Wednesday, June 29, 2005

MISCHIEVOUS DAD

(Originally run 1/9/04 on our old site)

Ernie Simpson

I sometimes wonder, as I get older, how my dad viewed things in his last years. He was very philosophical in some ways, and had a ‘feet on the ground’ type of attitude that always seemed to be there. He had a common sense approach to just about everything, for which I had great respect. However, I remember stories he told me of his being a young man, and some of the funny stuff he pulled. So, when he was younger, he was ‘one of the boys’ who liked to horse around with friends. It sometimes got him into trouble.

In the early ‘30’s, entertainment was the type that was created or at least required creativity, and sometimes the greatest form of entertainment was the practical joke. This was especially true with the young men who lived around the Four Mile Hill community or Holly Springs, north of Searcy.

He told me once about the time he and a friend decided to play a practical joke on an ‘ol boy who had just begun to date. This guy thought well of himself evidently; dad said he was kind of a ‘dandy’ with a cocky attitude. He always dressed very stylishly, and always wore boots with a semicircle metal tap on the heels, that made a loud clicking noise on gravel or concrete. Very cool in those days.

One night the guy went to see a girl down the road, and dad and his friend decided to scare the suitor. They took a black slicker-type raincoat, and tied it to a rope with a wire brace through the arms, and laid the slicker flat in the road. They then ran the rope over the limb of a tree overhanging the road, and waited quietly in a ditch.

Few people had cars, and when all else failed, walking or horseback was the transportation for dating. So the victim had walked to the girl’s house that evening.

It was a dark night, you could barely see in front of you , dad said, and pretty soon they heard the guy coming down the gravel road, the taps making a lot of noise on the gravel, clip, clop, clip, clop. He approached close to where they were, when they slowly began to raise the black slicker up from the road with the rope.

As the slicker rose to its full length, the guy saw it, and stopped short in the road, and shakily uttered, “Whoaaaaa, by God!” There was total silence for a moment as he tried to make out the scary shape that rose up from the roadbed. Finally, he issued a challenge.

“I don’t know who you are, but by God, if you don’t speak up, I’m going to let you have it!” He picked up a large rock and drew back. “One, two…” and let go. The rock hit the slicker, made a loud rattling noise, and the guy wheeled around and took off at full speed the way he came. Clip-clop, clip-clop, clip-clop!

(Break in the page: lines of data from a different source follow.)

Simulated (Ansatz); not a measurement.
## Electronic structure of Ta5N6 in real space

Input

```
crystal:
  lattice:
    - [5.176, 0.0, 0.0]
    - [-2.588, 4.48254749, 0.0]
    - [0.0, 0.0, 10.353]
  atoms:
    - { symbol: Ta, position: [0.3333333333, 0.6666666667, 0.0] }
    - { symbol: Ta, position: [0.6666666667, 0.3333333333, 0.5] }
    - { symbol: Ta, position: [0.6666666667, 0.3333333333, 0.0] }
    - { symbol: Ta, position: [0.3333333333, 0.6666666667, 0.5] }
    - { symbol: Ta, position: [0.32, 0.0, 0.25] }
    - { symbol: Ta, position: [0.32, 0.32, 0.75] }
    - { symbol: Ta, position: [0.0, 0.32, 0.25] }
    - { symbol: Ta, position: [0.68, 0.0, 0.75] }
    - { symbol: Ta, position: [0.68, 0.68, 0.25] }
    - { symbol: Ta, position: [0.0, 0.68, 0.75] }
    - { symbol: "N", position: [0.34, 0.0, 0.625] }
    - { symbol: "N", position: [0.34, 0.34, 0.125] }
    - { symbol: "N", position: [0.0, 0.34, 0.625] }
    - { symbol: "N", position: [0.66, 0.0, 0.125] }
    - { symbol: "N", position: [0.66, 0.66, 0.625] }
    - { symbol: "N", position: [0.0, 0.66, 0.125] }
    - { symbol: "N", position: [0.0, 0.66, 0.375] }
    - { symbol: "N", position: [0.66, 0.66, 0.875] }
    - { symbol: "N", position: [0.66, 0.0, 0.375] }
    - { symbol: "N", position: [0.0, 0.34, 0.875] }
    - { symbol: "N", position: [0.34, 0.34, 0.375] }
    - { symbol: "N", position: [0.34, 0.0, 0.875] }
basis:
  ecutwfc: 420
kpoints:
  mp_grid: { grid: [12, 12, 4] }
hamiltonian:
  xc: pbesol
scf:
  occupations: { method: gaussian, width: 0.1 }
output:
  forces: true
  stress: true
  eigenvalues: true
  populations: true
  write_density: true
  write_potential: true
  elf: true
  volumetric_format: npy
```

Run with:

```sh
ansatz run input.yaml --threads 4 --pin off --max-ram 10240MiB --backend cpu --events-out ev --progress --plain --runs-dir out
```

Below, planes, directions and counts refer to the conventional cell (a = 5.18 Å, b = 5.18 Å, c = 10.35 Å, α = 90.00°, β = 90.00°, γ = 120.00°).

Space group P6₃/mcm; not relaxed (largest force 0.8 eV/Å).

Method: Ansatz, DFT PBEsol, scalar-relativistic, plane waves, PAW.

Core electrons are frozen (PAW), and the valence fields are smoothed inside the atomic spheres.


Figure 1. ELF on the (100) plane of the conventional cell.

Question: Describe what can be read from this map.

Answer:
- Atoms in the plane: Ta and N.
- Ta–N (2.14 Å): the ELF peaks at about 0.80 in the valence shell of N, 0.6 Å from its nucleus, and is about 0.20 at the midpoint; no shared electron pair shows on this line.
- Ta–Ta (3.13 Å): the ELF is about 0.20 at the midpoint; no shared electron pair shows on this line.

Dad and his friend started laughing and kept on until the guy was out of earshot with the sound of the heels taps fading in the distance. He said they laughed till they hurt, finally able to get to their feet, stomachs hurting from laughing so hard. He told me they kept that story a secret for many years. No names were ever mentioned.

EDITOR’S NOTE: My dad grew up on the Ohio River. When I was young, I listened to him Remembering When with a high school chum of his. This included such little items as their gangs stealing a couple of rowboats, loading them up with as many big rocks as would not quite sink it, going out in the middle of the river, and then each boat load trying its best to pound a hole in the bottom of the other boat and sink it.

Dad summed it up by saying, “You know, if today we caught our kids doing some of the things we did at their age, we’d probably kill them for it, if whatever they were doing didn’t do it first.”